It's because we think in 3D, so we only really see three steps of exponential growth.
If we thought in 100D, we might have a better sense for it, because we'd be able to see a hundred of them.
Hypervolume grows exponentially.
One way to get a really rough idea is to try and control each and every joint individually.
Close your eyes and try to imagine that each joint, each muscle is a dimension along which you can move (by moving it), and your posture at any given moment is a point in that space. When you move, you make a line through it. Don't picture it, just feel it.
What is the shape of that space?
You can get an idea of what exponential growth is like by exploring how the shape of that space changes as you add more and more things you're controlling.
> ... In the case of a discrete domain of definition with equal intervals, it is also called geometric growth or geometric decay, the function values forming a geometric progression. ...
That is growing exponentially with number of dimensions. The earlier post assumed fixed but large number of dimensions and varying linear size, so that would just be a power law.
> It's because we think in 3D, so we only really see three steps of exponential growth.
> If we thought in 100D, we might have a better sense for it, because we'd be able to see a hundred of them.
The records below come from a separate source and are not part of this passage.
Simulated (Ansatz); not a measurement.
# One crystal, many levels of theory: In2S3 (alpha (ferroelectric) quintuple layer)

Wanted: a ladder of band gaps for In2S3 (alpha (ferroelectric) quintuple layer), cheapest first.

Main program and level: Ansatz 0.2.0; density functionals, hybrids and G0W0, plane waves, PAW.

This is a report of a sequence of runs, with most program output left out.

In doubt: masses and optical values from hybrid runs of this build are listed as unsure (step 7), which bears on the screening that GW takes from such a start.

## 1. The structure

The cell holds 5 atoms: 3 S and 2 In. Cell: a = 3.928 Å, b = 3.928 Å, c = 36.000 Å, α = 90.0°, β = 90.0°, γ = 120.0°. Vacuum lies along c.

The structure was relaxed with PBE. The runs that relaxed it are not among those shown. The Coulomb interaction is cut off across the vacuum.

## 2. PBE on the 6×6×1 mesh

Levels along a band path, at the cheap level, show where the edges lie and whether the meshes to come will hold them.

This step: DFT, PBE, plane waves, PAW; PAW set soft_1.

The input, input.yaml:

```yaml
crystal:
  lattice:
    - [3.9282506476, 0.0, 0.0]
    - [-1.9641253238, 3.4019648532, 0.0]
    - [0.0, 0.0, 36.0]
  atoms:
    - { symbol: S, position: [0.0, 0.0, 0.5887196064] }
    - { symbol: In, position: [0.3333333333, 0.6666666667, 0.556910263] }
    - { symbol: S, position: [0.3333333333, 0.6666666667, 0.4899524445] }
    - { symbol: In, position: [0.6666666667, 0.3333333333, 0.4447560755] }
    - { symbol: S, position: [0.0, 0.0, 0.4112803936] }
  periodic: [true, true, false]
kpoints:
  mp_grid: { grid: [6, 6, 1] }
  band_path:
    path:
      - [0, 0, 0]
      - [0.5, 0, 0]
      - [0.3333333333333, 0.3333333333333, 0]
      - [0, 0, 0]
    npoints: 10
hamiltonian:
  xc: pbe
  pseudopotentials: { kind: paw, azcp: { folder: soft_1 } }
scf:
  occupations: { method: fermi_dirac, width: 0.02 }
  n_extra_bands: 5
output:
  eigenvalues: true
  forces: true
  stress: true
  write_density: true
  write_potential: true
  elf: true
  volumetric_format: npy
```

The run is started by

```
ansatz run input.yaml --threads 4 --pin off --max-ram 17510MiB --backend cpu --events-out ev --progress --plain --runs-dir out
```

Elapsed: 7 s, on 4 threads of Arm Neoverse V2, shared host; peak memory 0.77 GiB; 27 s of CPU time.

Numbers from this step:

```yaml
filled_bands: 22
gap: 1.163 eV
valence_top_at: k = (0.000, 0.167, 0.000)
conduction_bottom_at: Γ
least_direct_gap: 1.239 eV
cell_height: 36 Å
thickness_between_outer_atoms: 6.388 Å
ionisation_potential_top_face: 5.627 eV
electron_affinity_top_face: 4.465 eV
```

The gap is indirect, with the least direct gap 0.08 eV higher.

This is pretty clearly talking about getting a better sense of the asymptotic behavior in number of dimensions, and having a better intuition if you see a hundred steps than if you see three. The three steps of exponential growth mentioned are in transitioning from a single cube, to a line of 10 cubes, to a grid of 10x10 cubes, to a block of 10x10x10 cubes. But that's sort of where we tap out, because we're so heavily wired for 3D -- if we dealt with 100D, we'd have 100 such steps we could intuitively observe, and so have a better sense of asymptotics.
This is further seen in that the exercise is based on increasing the number of dimensions to explore the growth of the space as the dimensionality changes. It's literally adding more and more terms to a product space, and so clearly dealing with issues about dimensionality.
You're simply wrong, and incredibly uncharitable in your interpretation.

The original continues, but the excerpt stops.